Later today the Obama Administration will reportedly announce major changes in the U. S. space program that may amount to the effective end of manned space flight after this decade. As a guy who has been trying to mount his own mission to the Moon I’m not yet sure how I feel about this. Maybe it is a great opportunity, but probably not.

The FY2011 federal proposed budget will be published with the following changes:

— NASA’s Constellation program to replace the Space Shuttle will be cancelled and all hardware development will be stopped including Ares 1, Ares 5 and Orion.

— The Moon is no longer the first stop in the exploration program, replaced by the so-called Flexible Path which really does not mean anything: “We are not sure where we are going, whether to the Moon, asteroids, empty space (Lagrangian points) or Phobos, so we will spend years and billions of dollars thinking about it while deferring any real mission development.”

— NASA human spaceflight will concentrate on International Space Station (ISS) flights, using commercially developed hardware (whatever that means: NASA has had zero success in relying on outsourced systems).

— There is no real post-ISS program. Maybe something will happen past 2020 but that is for the next administration to figure out.

Where NASA goes other space agencies will follow (the Europeans, Indians, even the Russians, possibly leaving only the Chinese still headed to the Moon). The Moon is out as a destination, considered by some as too hard and others as too boring. Over the next two years we will see a serious drop-off in interest expressed by various groups (like the Google Lunar X-Prize effort).

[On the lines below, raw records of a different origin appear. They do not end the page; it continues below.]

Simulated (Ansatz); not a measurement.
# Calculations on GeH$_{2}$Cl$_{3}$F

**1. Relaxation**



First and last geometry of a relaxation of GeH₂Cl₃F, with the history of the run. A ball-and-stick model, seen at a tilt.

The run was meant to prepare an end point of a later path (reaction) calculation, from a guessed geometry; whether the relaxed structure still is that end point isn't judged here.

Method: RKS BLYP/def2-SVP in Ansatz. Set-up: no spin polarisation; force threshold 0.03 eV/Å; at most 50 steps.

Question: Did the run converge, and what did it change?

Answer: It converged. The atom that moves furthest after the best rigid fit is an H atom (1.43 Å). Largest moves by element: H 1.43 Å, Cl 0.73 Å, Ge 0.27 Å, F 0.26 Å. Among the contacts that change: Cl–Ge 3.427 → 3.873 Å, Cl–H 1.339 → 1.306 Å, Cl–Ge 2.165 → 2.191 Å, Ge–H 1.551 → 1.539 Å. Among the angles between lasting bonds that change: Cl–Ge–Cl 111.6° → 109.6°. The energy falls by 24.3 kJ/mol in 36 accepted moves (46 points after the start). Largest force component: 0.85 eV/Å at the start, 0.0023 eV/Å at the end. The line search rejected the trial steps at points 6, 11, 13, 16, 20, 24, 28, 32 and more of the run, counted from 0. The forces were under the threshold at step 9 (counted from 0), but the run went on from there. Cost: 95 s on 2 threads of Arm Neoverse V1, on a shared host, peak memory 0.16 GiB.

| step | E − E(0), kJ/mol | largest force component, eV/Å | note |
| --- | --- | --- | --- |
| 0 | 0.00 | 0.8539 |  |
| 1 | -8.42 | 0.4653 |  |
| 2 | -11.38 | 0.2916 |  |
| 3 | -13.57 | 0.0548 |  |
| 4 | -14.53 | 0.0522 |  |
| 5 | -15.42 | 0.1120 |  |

This has happened before: back in 1990s everybody was into Mars missions (NASA, other government agencies and private groups). When NASA lost interest in Mars around 2001-03 and turned to Moon other nations followed.

On one hand this pending announcement is terribly disappointing. There is a very high chance that we will see an end to U. S. human spaceflight within the next few years. But it was probably inevitable. NASA is too screwed up to do anything else without a major restructuring and that would require spending too much Presidential capital in this terrible economy.

My Moon mission, of course, is still on.